Shaun King is a 36-year-old Atlanta-based activist who has played a prominent role in anti-racism movements such as Black Lives Matter. He publicly identifies as “black or biracial” and is the son, according to a 2012 profile, of “a Caucasian mother and an African-American father.” Yesterday, however, the nativist website began questioning King’s story of his upbringing, and focused on purported evidence suggesting that his father is in fact white. King eventually dismissed Breitbart’s questions as the work of a “white supremacist conspiracy,” but not before further inflaming a debate that has since mesmerized conservative media circles.

Breitbart’s report, authored by the British Gamergate activist Milo Yiannopoulos, suggests that King has repeatedly lied about his race, illicitly obtained a scholarship funded by Oprah Winfrey for men attending a historically black university, and exaggerated the severity of physical injuries he sustained during a 1995 hate crime and an unrelated car accident. Yiannopoulos draws heavily from documents obtained by Daily Caller reporter Chuck Ross and a blogger named Vicki Pate, the latter of whom appears to be obsessively devoted to smearing black people who were killed by police officers and discrediting black people who managed to survive police brutality.
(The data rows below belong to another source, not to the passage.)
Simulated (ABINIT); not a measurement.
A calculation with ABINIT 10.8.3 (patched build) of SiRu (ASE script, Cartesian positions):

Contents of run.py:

The crucial piece of evidence is King’s birth certificate, acquired by Pate earlier this month, which indicates he was born to Naomi Kay Fleming and Jeffery Wayne King of Versailles, Kentucky in 1979. Based on King’s Instagram, Fleming certainly appears to be white. However Pate managed to locate several police mugshots that purport to depict a man matching Jeffery Wayne King’s description, down to his name, age, and Kentucky residence. Determining a person’s race from photographs alone is impossible, but the man in these mugshots is clearly fair-skinned.

Mugshots appearing to depict Jeffery Wayne King of Kentucky in 1996 and 2007

After Breitbart’s piece came out, The Daily Beast reported that “criminal records identify Jeffrey King’s ethnicity as white.” This appears to refer to Broward County, Florida records which indicate that a serial arrestee named Jeffery Wayne King—whose biographical details line up closely with the father named on Shaun King’s birth certificate and the man of the same name who was arrested several times in Kentucky—is listed as white.

Furthermore: Last night, CNN anchor Don Lemon said he had contacted an unnamed member Shaun King’s family, and reported that this member told him that both of King’s parents are white. He also described a conversation with King himself:

LEMON: OK. Welcome back, everyone. Here’s our breaking news tonight. Shaun King, he is a leading voice for the Black Lives Matter facing some very tough questions and tonight about his own race. A family member tells CNN that both King’s parents are white. But when I asked him tonight if he is legally black or white, initially, he did not answer. But, later, he referred to himself as bi-racial. But then when I asked him if that’s what he chose on his birth certificate I did not hear back from him. No answer on that.

The evidence here is substantial, and while questions about King’s racial background seem to have been floating around for the past few weeks, the activist did not address them directly until his birth certificate received Breitbart’s attention on Wednesday. Several hours after the website’s report, he took to Twitter to dispute its central argument—that he is not, in fact, black or biracial—first by describing Vicki Pate as a “known white supremacist” and later by stating that his family is “one big mess” and “full of secrets, divorce, affairs, etc.”

King did not expand on what he meant by his “racial story” or why it was “scandalous,” and otherwise did not address the fact that both of the parents listed on his birth certificate appear to be white—an omission that Breitbart immediately highlighted as further proof that King is not black or biracial. At the same time, King’s tweets raise the possibility that his birth certificate does not fully (or even accurately) describe the circumstances of his birth or upbringing.

Given the sheer weirdness of this story, it’s worth pausing to point out a few things that are true:

  1. Shaun King, as a highly visible anti-racism activist, has been repeatedly attacked by conservatives for what they say are major inconsistencies in his public statements (such as the nature of the aforementioned hate crime in 1995) and their belief that King is profiting off of the deaths of black people from police brutality. One of his earliest antagonists was none other than Charles C. Johnson.
  2. The same conservatives who are attacking King tend to believe that he and other activists systemically and deliberately exaggerate—and in some cases invent wholesale—the degree of subjugation experienced by black people during encounters with law enforcement. In other words, they tend to be racist.
  3. The arguments against King described in points 1 and 2 are not supported by any real evidence.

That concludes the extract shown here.